Now to the solution, we can load CSV and text files easily in SQL Server Integration Services (SSIS) without requiring much time, energy and also in a way that's constructed to handle more data growth. Let's jump right into the Business Intelligence Development Studio or Visual Studio to get started. Here are the SSIS Packages I have created for this tip, feel free to use them as a point of reference as you read this tip (note that one adds a derived column to also import the file name, the other is generic and allows you to adjust as you need).
1. Start with a Foreach Loop Container as shown in the first image below. We will place a few tasks inside of this container momentarily. Also, we'll create two string variables, one called ArchiveFolder and the other CurrentFile as shown in the second image below. The CurrentFile variable should be empty, while the ArchiveFolder variable should have the location where we want our files to be moved after the data are imported. To access the variables window navigate to View | Other Windows | Variables.

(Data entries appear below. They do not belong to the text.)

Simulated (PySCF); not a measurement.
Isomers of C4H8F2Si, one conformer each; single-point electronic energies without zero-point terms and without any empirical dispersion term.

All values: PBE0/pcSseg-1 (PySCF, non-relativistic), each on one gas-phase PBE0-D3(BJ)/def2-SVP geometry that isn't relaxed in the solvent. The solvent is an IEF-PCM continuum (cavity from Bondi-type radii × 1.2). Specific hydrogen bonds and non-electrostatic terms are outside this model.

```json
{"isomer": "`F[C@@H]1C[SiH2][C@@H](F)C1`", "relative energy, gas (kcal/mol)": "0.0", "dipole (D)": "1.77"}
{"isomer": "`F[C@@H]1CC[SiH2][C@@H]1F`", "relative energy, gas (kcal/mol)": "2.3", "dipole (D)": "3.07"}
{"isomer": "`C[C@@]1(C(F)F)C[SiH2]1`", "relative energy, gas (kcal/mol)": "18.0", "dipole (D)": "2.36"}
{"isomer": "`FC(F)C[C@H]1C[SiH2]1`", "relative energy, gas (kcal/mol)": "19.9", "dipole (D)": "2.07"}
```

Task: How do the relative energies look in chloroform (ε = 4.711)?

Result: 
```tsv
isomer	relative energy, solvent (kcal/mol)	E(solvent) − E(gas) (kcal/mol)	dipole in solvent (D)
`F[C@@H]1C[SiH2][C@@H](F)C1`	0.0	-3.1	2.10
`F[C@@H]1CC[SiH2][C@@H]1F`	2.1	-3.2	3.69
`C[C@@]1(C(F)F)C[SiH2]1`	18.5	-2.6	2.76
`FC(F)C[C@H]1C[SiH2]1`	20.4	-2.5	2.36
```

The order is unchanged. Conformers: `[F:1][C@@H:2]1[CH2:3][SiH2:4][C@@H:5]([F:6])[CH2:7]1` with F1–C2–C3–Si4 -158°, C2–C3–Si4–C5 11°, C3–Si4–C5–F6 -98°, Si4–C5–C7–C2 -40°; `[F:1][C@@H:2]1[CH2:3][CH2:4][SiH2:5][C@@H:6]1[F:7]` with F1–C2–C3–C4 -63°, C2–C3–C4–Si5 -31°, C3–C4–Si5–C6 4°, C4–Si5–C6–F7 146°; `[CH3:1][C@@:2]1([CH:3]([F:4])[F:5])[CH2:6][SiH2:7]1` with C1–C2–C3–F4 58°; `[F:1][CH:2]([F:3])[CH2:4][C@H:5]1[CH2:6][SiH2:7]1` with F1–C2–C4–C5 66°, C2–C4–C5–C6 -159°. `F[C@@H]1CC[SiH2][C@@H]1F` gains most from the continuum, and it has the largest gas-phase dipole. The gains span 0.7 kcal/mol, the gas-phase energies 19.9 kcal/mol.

2. Next, we double click the For each Loop Container. On the Collection tab (the first image below), we'll enter the path where we are going to import the files from (in the Folder text box) - for instance, C:\OurFolder. In the Files text box, we'll enter the extension of the files (and select the "Fully qualified" radio button) - for instance, *.csv* would mean that we're importing CSV files. Next click we'll, click Variable Mappings tab (in the second image below), and insert the variable CurrentFile with an Index of 0 (should be default on the index).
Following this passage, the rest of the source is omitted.